Careless Talk Costs Lives, went the World War II poster.

It can also cost money – just ask Credit Suisse.

Last week the bank was clearly floundering, but not yet dead. What it needed was unequivocal backing from a serious investor, preferably not the government.

Instead, when Saudi National Bank (SNB) chairman Ammar Al Khudairy was asked if it would increase its stake in Credit Suisse on Wednesday last week, he replied: “Absolutely not”.

And that was pretty much that.

We can’t be sure if Credit Suisse would have got through had Al Khudairy said nothing, or something else.

But it seems to me it had a fighting chance.

As others have pointed out, SNB “shot itself in the foot”, since it was among those with much to lose.

To his credit, Al Khudairy gave an honest answer. He told the truth and plainly had not just emerged from a media training session designed to find any evidence of humanity and remove it.

In hackland we prefer his approach.

But there’s no denying the world might look a bit different had he merely mumbled “we’ll see”, or “we’ll rule nothing out”. That isn’t exactly an endorsement, but it is better than what he did say.

During the last financial crisis I recall flaks getting cross about what they saw as reckless reporting. Us saying so-and-so was in trouble, immediately meant that they probably now were.

I think we mostly got it right. But none of us had seen the like, and everyone was winging it.

This time there’s definitely a case for hacks to be cautious and bankers to say as little as possible.

Press release of the day

The first two months of this year have produced the lowest number of residential property transactions since April 2020 when the UK was in Lockdown, says leading advisory firm Blick Rothenberg.
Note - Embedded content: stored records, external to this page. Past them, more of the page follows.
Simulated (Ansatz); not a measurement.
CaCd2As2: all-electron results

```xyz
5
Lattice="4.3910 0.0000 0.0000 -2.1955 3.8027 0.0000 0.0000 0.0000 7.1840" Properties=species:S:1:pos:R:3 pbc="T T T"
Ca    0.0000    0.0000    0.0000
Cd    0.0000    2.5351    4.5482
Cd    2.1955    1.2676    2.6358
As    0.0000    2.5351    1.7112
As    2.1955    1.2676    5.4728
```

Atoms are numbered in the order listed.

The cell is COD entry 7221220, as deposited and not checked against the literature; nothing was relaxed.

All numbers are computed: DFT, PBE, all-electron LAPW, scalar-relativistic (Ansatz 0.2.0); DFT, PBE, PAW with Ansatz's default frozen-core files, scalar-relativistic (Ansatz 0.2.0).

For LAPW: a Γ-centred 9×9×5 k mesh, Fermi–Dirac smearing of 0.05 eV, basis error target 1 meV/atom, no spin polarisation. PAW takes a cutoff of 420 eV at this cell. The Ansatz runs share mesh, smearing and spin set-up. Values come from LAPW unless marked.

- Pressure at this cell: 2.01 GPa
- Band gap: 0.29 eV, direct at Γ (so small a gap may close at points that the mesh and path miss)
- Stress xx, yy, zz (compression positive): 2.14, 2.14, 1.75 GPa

This is “evidence of the destruction wrought by Liz Truss and Kwasi Kwarteng financial mismanagement. Mortgage rates shot up and households lost all confidence in their ability to fund a monthly budget that included mortgage payments increasing exponentially”.

Stories that will keep rolling

1) Has the Fed got interest rates all wrong? Should Jerome Powell go?

2) Do our inflation figs give the Bank of England any wiggle room?

3) Which sectors are going to see the most job cuts in the end? Banks?

4) What blockbuster has Bloomsbury got up its sleeve?